If you think your tween may need after school care for a little while longer, you'll need to look into your options regarding your child's care. Keep these ideas in mind when searching for after school care for your tween, and be sure you discuss the options with your child before you commit.

Does Your Child's School Provide After School Care?

Many elementary and middle schools offer after school care either through the school itself or through outsourced community organizations. These options are great for parents who need to find after school care for just an hour or two. Many programs offer flexible plans, allowing for daily care, or occasional care as needed. Be sure you check out the program thoroughly to make sure that the program is varied enough to keep your tween interested. If it's not, he'll quickly become bored and will no longer want to continue to attend.

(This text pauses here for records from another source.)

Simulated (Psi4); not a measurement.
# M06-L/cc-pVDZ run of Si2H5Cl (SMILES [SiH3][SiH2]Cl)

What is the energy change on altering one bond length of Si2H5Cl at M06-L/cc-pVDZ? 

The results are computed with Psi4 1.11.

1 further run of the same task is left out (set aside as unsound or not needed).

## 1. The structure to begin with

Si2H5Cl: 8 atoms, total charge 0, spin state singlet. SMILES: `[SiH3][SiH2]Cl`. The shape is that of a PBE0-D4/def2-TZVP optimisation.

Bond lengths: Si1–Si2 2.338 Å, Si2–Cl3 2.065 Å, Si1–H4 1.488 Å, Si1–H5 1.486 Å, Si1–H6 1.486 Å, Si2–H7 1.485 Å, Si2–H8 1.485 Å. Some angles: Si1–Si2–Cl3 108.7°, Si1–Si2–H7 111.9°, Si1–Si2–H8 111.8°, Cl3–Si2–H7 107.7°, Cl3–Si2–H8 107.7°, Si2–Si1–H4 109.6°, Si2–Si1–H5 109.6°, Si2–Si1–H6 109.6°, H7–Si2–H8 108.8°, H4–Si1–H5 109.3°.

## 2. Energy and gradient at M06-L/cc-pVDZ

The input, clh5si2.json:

Local Community Centers or YMCAs

If your child's school doesn't offer after school care, local community centers or YMCAs may. Students who participate in the these programs are generally bused from the school to the center, making it easy for parents. Such programs usually offer tutoring services, physical activities, crafts, games, and time for students to tackle homework assignments.

Volunteer Opportunities

If your tween only requires occasional after school child care, you might be able to find a volunteer opportunity for him that will help him foster his citizenship skills as well as provide a safe environment for him for an hour or two every week. Look into volunteer opportunities at area museums, churches, your child's school, or your local library.

Friends and Neighbors

Friends, neighbors, and relatives may be willing to watch your child occasionally. Offer to coordinate an after school child care co-op, each of you taking responsibility for a particular day or week. Even if you can't watch other children during the week, you might be able to help other members of the co-op by watching their children on the weekends.

Clubs, Service Groups, and Sports

Extra-curricular activities can be fun for your tween, expand his horizons and provide you with much needed child care. Look into opportunities at your child's school, through youth sports organizations, or local parks and recreation departments. Other organizations to consider include service groups such as the Girl Scouts or the Boy Scouts of America.